Friday, May 20, 2005

working with new coders; artists needed

over the last couple of months i've had the dinstinct privilege of working with a large number of new KDE hackers. this week a new hacker, Jaison, stepped up with some patches for KJots and will be working on that application. this is great as i really don't have time for it right now. Marc Cramdell, as i mentioned in my previous entry, got his first kicker patches into svn.

these newer people often need a bit of hand-holding and a lot of patch review, much as i did when i joined the project. it's not that they aren't good developers, it's just that KDE is a big code base. if you tuck yourself right into the middle of it, there's a fair amount of things to learn. i consider the time i am able to spend helping these new comers learn the KDE ropes a terrific investment. while many new patch contributors fade away after a week or a month, a few stick around for a good long time. i know for a fact that people i've had a hand in helping into KDE development have written a lot more code for KDE than i have when you sum it all up. probably an order of magnitude more code, in fact. so i see an hour here or an hour there of my time translating into dozens or hundreds of hours of new input into the project. this is a good thing and helps keep KDE a vital project.

i see people such as Matt Rogers and Scott Wheeler doing the same sort of thing, and this is just brilliant. this is one of the more effective ways that we grow our community of developers and keep it healthy.

of course, it's not all about developers, either ... for kicker, i need artists too =) with the new KDE artists site around the corner, or so i've heard, i'll be leveraging that to look for people who can help with the look issues around kicker and the desktop. i'm not a visual artist, i'm a coder, so i need all the help i can get there ... =)

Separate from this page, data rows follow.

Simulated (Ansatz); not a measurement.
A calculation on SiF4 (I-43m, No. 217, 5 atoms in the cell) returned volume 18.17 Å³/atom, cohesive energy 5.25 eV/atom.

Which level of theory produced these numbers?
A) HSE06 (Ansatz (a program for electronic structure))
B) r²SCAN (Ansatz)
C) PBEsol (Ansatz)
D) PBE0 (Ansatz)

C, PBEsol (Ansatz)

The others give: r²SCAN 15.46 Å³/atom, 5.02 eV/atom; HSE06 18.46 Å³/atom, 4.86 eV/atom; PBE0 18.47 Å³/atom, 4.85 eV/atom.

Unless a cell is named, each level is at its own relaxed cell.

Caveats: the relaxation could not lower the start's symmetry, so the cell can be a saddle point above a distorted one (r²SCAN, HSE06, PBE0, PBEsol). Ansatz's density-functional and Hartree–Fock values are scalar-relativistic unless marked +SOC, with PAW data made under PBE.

i also snagged a new laptop via work ... nothing spectacular, but >3x faster than my old one, a display the doesn't suck and without the form factor of a boat anchor. i've been using it as a way to sneak out to the coffee shop and plunk way on the FreeNX client libraries. i've spiffied them up a bit on so i can finally do a freakin' release of my NX client, which i need to do so other people can work on it as well. i get way too board working on it by myself. i'm too social, in that sense.